Without question, the 20th century produced some of the most intense and highly publicized court battles the U.S. has ever seen, from the McMartin preschool sexual abuse case to the courtroom drama involving O.J. Simpson.
On Friday, the University of Florida Office of the President, the Bob Graham Center for Public Service and the Levin College of Law will present two talks by Cornell University Dean and American Studies Professor Glenn Altschuler, who will draw on his discussion of these and other trials in a just-published book, “Ten Great American Trials: Lessons in Advocacy.”
The book is co-authored by Faust Rossi, a law professor at Cornell.
Altschuler, the Thomas and Dorothy Litwin Professor of American Studies and dean of the School of Continuing Education and Summer Sessions at Cornell, is a prolific writer who has authored 11 books – as well as thousands of essays, columns and reviews for The New York Times, the Los Angeles Times, NPR and other outlets.
He is also a noted speaker and a respected mentor and teacher at Cornell, where he was named a Stephen H. Weiss Presidential Fellow, Cornell’s most prestigious award for undergraduate teaching. His survey course about U.S. popular culture is a perennial favorite among undergraduates on the Cornell campus.
“Glenn is a highly knowledgeable and entertaining speaker whose natural eloquence and skills as a storyteller never fail to delight and enthrall audiences,” said UF President Kent Fuchs, who was Altschuler’s colleague during the 12 years Fuchs spent at Cornell. “I’m thrilled he will speak at UF, and I know everyone who attends his talks will find them both engrossing and highly informative.”
At 10 a.m. Friday, in the College of Law’s Holland Room 180, Altschuler will examine the McMartin sexual abuse case—the longest and most expensive criminal trial in American history.

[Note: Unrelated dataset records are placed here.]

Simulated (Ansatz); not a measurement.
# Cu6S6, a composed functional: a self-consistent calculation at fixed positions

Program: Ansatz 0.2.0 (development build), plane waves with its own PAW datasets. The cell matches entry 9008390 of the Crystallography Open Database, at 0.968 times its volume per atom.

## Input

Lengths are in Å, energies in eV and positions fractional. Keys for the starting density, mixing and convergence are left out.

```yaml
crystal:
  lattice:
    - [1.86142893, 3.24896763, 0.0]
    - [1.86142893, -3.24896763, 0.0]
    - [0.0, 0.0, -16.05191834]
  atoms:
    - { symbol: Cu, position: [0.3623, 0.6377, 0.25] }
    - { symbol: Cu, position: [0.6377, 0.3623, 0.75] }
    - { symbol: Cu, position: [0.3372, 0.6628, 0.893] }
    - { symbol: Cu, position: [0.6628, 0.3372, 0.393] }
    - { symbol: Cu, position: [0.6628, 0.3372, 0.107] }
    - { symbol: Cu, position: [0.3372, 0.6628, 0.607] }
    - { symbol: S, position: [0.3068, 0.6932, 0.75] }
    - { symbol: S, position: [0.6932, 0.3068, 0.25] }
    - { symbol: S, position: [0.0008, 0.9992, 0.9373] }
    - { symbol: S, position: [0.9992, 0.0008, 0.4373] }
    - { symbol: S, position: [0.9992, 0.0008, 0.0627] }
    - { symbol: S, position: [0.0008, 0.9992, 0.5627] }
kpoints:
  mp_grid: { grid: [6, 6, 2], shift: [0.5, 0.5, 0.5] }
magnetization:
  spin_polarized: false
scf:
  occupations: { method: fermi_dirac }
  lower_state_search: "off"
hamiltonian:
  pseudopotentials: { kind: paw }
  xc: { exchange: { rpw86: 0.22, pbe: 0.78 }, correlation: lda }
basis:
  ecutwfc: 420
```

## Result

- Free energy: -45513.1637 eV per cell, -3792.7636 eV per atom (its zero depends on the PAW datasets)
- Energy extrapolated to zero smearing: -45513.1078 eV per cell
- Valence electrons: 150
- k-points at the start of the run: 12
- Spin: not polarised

At 6 p.m. in the Pugh Hall Ocora, Altschuler will present a talk entitled “The Future Belongs to Those Who Tell the Best Stories: Lessons in Trial Advocacy.” The talk will draw on four of the 10 trials discussed in the book representing the “most highly publicized, intriguing and legendary court battles of the 20th century,” according to the American Bar Association, the book’s publisher.
Opening remarks for both talks will be made by Fuchs, who will also moderate audience question-and-answer sessions after Altschuler’s formal presentations.
Both talks are free and open to the public and parking is available. The 6 p.m. talk will be streamed live on the Bob Graham Center website at bobgrahamcenter.ufl.edu.